You’ve probably heard about the third shot drop and seen it in action. It’s one of the most important shots in pickleball (and one of the hardest to perfect).

As challenging as it is, it’s a shot that you’ll need in your arsenal if you want to perform consistently against good competition.

In this post, you’ll learn everything you need to know to master your third shot drop game.

What is the third shot drop?

The third shot drop is a specific type of “drop shot” that’s made on the third shot of a rally after the first two shots, the serve and return.

Functionally, the third shot drop is hit similarly to how you’d hit a dink. But it’s typically hit near the back of the baseline following a deep return, rather than close up at the net.

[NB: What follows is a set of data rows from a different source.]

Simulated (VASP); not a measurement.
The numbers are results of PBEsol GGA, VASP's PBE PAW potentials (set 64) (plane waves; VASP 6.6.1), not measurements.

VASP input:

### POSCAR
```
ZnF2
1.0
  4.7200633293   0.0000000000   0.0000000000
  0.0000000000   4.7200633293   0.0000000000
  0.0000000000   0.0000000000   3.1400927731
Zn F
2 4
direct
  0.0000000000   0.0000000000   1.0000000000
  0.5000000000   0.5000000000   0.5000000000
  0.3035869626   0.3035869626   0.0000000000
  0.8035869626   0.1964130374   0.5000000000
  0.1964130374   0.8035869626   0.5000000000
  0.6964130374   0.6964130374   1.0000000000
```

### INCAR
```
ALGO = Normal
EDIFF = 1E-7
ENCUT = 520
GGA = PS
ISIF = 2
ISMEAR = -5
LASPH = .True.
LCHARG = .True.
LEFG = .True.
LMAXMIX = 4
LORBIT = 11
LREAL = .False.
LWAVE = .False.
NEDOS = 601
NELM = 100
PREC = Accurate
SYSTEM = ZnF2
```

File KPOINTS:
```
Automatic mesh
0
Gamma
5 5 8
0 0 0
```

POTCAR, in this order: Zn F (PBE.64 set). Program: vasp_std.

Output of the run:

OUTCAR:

Just like a dink, the goal of the third shot drop is to make the ball arch upwards and land soft and unattackable in the opponent’s kitchen/NVZ.

The third shot drop is much harder than a dink, though, because it needs to be hit from further back on the court and in response to hard and fast returns, which are harder to put a soft touch on.

Some tennis players will be fortunate enough to pick this one up quickly. There are similar shots in tennis. It’s a bit of a combination of a tennis moonball and drop shot.

Note: There are two other types of third shots that you may commonly see: the third shot drive and the third shot lob, which we cover in other posts.

Why is the third shot drop so important?

In pickleball doubles play, the third shot is the most important shot of each rally for the serving team. A good third shot nullifies the receiving team’s positional advantage, while a bad one destroys the serving team’s chances to score a point.

To understand the importance of the third shot drop, it’s key to understand court positioning. In pickleball, the team that’s up at the net controls the pace of the game. Thus, being able to get to the net first is always an advantage.

The team that hits the third shot in a rally is at a disadvantage because they have to stay back and allow the second shot to bounce before they hit the third shot themselves, while the other team was able to move up and sit comfortably at the kitchen line after they hit the second shot.

A soft, arching drop that’s well-placed and drops right into your opponent’s kitchen keeps the ball moving slowly, which gives you time to get up to the kitchen line.

It also forces your opponent to have to dink the ball back over the net to you (i.e., making it unattackable). This is key because attackable fourth shots are very dangerous due to how much shot selection they allow for.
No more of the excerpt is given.